Tuesday, May 22, 2007

Confessions of a Chauvinist

I am officially no longer sick - and it's a good thing, too. With only 8 days left until the Austin deadline, my body picked a really bad time to render itself unproductive. So, hurray - we're well again. And in celebration of my full recovery, I have a story.

An ex of mine and I used to enjoy reading together. It was something we did pretty regularly. I would be sitting up on the couch and she'd come and lay her head on my lap and we'd both sit quietly and read.

There was a problem, though.

I had this weird thing about it. Anytime she was in that position on my lap and we were reading together, in order for my right arm to be comfortable, I had to be cupping her boob. I know, I didn't get it either.

As with most quirks, they're only cute during the beginning of the relationship. Eventually it started to annoy her, and she'd try and move my arm. I'd move it back. She'd turn a little, I'd turn a little. It was physically impossible for me to sit with her like that if I wasn't cupping her boob. Next she tried sitting up next to me.

That didn't work either.

Now my hand had to be on the inside of her thigh. It wasn't only confined to when we read, either. We both realized that anytime we'd be sitting next to each other on a couch, my hand would be on her thigh. I'd never noticed these quirks of mine before.

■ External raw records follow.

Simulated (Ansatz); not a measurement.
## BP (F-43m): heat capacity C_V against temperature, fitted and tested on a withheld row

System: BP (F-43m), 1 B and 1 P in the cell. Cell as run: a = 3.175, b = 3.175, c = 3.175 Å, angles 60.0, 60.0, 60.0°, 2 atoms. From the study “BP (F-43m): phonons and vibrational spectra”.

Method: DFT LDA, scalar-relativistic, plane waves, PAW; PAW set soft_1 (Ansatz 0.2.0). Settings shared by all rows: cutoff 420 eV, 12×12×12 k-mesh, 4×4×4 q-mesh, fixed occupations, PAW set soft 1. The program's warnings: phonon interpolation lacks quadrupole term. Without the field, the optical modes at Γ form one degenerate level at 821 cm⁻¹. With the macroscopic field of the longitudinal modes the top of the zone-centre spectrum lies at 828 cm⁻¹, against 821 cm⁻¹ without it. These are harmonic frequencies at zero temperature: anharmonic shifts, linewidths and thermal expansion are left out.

So I thought back to every relationship I'd ever had - and sure enough, in just about every instance where the seating positions were similar - my hand would either be cupping the boob or on the thigh. It was really perplexing.

Then years later, as I'm breaking up with a completely different girl, it came to me.

I was just territorial.

The chick was insisting that we remain friends, and as usual, I wasn't having any of it. I gave her my patented "I'm a dog" speech. It goes something like this...

We should stay friends.

No. Sorry. That'll never work.

Why the hell not?

Because I'm like a dog--

Well, I already knew that--

Let me finish. I'm like a dog, see. Once I've pissed on a tree, I don't ever want to think about another dog pissing on my tree again. Even if I'm sick of that tree. Even if I never want to piss on that tree again in my life - just the thought of another dog pissing on my tree would drive me fucking crazy. I'm sorry, I just can't handle that.

You didn't really just compare me and our relationship to a dog pissing on a tree.

I'm afraid I did. Goodbye.

So as I'm walking away after giving this same speech for the who knows how-manyeth time, it all came to me. I was simply territorial. I enjoy cupping the boob and putting my hand on the thigh because, in my eyes, those are my boobs and my thighs. That's just how I'm wired.

If you don't like it, don't sit so close.


Earl Newton said...

I fear for whoever sits next to you at the Oscars. I don't think Jack is into being pissed on.

Matt Hader said...

Question: Are we allowed to write a caption for this photo...?

IQCrash said...

lol which photo? the girl?

Matt Hader said...


Emily Blake said...

Wow. That might explain why you end up with women with low self-esteem.

Matt Hader said...

I meant to write "log line." Apologies...

IQCrash said...

"Wow. That might explain why you end up with women with low self-esteem."

Because I'm territorial?

And truth be told, I kinda like them a little damaged with low self-esteem. ;)

Scott the Reader said...

I think you're overthinking it.

Boobs just feel good.

IQCrash said...

See, this is what makes Scott such a great reader. He cuts through the bullshit and gets to the essence of what you're trying to say.

The man is a genius, I tell you.

Oh, and Matt, if you've got a great logline that can do justice to that premium rack - then it's your duty, nay, your obligation to tell it to us.

Matt Hader said...

Horror/Thriller/Rom-Com --

Lonely Flight Attendant unwittingly checks into a hotel haunted by evil beings bent on possessing her body.

Title -- "It Hurts Here, And Here."

chris soth said...

I think you're entitled. She wants head in lap. You want hand cupping boob. Everyone's got their desires, no one's obligated to meet the other's...did she ask permission for head on lap? No. She wanted to be comfortable. You want to be comfortable too. It's not like you're demanding sex or something.

or i'm just crazy.

Anonymous said...

taking a page out of Matt's book

Rom/Com "Is It Cold In Here Or Are You Just Glad To See Me?"

A sexy butcher forms a union after the Hooters restaurant chain takes over her floundering business and demands everyone wear new uniforms.